Paris Is TurningPosted: August 8, 2015 | |
Paris is turning schools, hotels into housing for migrants.
France has approximately 25,000 beds designated for asylum seekers, a number far short of the needs of the nearly 70,000 who applied for asylum in the country last year, part of what Julliard called the ‘unprecedented migrant crisis’ facing Europe.
PARIS (AP) — Maggy Donaldson reports: Before the Taliban forced him to flee Afghanistan, Younis exported flowers to the United Arab Emirates and China.
The 30-year-old crossed Iran, Turkey and much of Europe before arriving in Paris a month ago, a brutal journey that left him with a discolored lesion on his ankle and a swollen leg.
“I’m not poor. I like my country. I lived with my family. If I didn’t have to leave, I would live in Afghanistan.”
— Younis, Afghan refugee, who now sleeps in a former Paris high school
After weeks living on the banks of the Seine, Younis — who gave only his first name because his asylum application is still being processed — now sleeps in a former Paris high school that has been empty for four years, one of about 200 migrants living there.

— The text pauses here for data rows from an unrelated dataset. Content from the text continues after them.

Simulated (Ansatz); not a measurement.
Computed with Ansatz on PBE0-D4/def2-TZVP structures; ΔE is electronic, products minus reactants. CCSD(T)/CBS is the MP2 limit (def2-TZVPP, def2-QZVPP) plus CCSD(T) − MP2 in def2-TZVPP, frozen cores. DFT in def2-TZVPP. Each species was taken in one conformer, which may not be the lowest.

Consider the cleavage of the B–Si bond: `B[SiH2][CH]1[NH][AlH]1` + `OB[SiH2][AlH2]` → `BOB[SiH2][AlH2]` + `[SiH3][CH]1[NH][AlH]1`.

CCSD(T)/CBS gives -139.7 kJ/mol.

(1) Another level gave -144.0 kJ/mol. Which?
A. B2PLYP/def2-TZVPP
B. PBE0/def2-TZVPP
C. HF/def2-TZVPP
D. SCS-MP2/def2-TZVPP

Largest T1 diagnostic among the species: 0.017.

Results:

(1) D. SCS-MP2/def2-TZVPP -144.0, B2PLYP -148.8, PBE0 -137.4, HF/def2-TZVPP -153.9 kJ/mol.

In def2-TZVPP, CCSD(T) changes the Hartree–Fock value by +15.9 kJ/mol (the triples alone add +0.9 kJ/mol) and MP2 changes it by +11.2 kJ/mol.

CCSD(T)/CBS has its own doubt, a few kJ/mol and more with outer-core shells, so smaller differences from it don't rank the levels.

“Paris is turning a blind eye to humanitarian groups converting abandoned public buildings like the school into migrant centers, recognizing that the 1,000 official emergency housing spots Paris has created since June are not enough to shelter all migrants left without a roof.”
Paris is turning a blind eye to humanitarian groups converting abandoned public buildings like the school into migrant centers, recognizing that the 1,000 official emergency housing spots Paris has created since June are not enough to shelter all migrants left without a roof, Paris’ deputy mayor, Bruno Julliard, told French radio.
“I don’t have a job or a place to stay, I can’t read, I can’t focus.”
The school’s classrooms are lined with sleeping bags atop makeshift cardboard mattresses. Migrants drink instant coffee and eat goulash concocted from donated ingredients. It’s bare-bones, but migrants, activists and many city officials agree it’s better than being on the streets.
The asphalt courtyard echoes with myriad languages as migrants kick soccer balls, play cards, or paint murals on the school’s peeling walls. Younis studies, writing French in meticulous cursive next to translations in his native Dari. The alphabet is different and the sounds are foreign, but he said the real challenge is that “I don’t have a job or a place to stay, I can’t read, I can’t focus.”